Re: [PATCH v12 17/22] gpu: nova-core: Hopper/Blackwell: add FSP send/receive messaging

From: sashiko-bot

Date: Mon Jun 01 2026 - 23:37:27 EST

Thank you for your contribution! Sashiko AI review found 3 potential issue(s) to consider:
- [High] Unbounded kernel memory allocation based on untrusted hardware input.
- [High] FSP message synchronization ignores `task_id` and mishandles timeouts, leading to permanent message desynchronization.
- [Medium] FSP protocol structures use native integer types and are directly transmuted from byte streams, breaking big-endian compatibility.
--

commit 4be2156ade2cecdc1c8a1f092241ae18c134074e
Author: John Hubbard <jhubbard@xxxxxxxxxx>

gpu: nova-core: Hopper/Blackwell: add FSP send/receive messaging

This commit introduces the synchronous send-and-wait path for FSP messaging
in the nova-core driver. It defines FSP protocol structures and a
send_sync_fsp method to exchange messages with the FSP hardware.

> diff --git a/drivers/gpu/nova-core/fsp.rs b/drivers/gpu/nova-core/fsp.rs
> index f3524137d9f78..67cf83aba83c6 100644
> --- a/drivers/gpu/nova-core/fsp.rs
> +++ b/drivers/gpu/nova-core/fsp.rs

[ ... ]

> @@ -22,18 +26,56 @@

[ ... ]

> +/// FSP command response payload (NVDM_PAYLOAD_COMMAND_RESPONSE).
> +#[repr(C, packed)]
> +#[derive(Clone, Copy)]
> +struct NvdmPayloadCommandResponse {
> + task_id: u32,
> + command_nvdm_type: u32,
> + error_code: u32,
> +}

[Severity: Medium]
Will this structure parse values incorrectly on big-endian architectures?
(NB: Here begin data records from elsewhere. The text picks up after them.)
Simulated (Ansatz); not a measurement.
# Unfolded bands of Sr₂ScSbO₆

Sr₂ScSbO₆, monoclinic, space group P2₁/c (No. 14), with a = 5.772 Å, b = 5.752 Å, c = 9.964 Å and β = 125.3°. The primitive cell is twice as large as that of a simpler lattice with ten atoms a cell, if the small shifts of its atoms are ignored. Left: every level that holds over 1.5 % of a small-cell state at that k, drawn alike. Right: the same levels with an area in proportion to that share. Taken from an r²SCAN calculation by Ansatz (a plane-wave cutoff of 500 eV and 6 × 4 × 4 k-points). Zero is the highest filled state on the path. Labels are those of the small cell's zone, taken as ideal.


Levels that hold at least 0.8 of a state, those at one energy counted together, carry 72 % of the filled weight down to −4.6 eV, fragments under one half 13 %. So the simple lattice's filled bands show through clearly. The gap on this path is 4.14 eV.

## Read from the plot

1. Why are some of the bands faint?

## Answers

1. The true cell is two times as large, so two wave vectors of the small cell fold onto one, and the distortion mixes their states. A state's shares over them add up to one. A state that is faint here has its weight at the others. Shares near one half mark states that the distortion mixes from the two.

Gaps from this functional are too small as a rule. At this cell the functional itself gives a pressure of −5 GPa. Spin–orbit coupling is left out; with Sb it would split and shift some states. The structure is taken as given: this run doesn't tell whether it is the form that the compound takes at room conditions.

The FSP hardware writes responses in a fixed endianness (little-endian), but
this uses native u32 types. When FspResponse::from_bytes_prefix transmutes
the byte stream, it could result in corrupted values and spurious validation
failures like command_nvdm_type != M::NVDM_TYPE on big-endian systems.

Should these use explicit little-endian types instead?

[ ... ]

> @@ -70,4 +112,79 @@ pub(crate) fn wait_secure_boot(

[ ... ]

> + fn send_sync_fsp<M>(&mut self, dev: &device::Device, bar: &Bar0, msg: &M) -> Result
> + where
> + M: MessageToFsp,
> + {

[ ... ]

> + let packet_size = num::u32_as_usize(packet_size);
> + let mut response_buf = KVec::<u8>::new();
> + response_buf.resize(packet_size, 0, GFP_KERNEL)?;

[Severity: High]
Could this trigger an unbounded kernel memory allocation?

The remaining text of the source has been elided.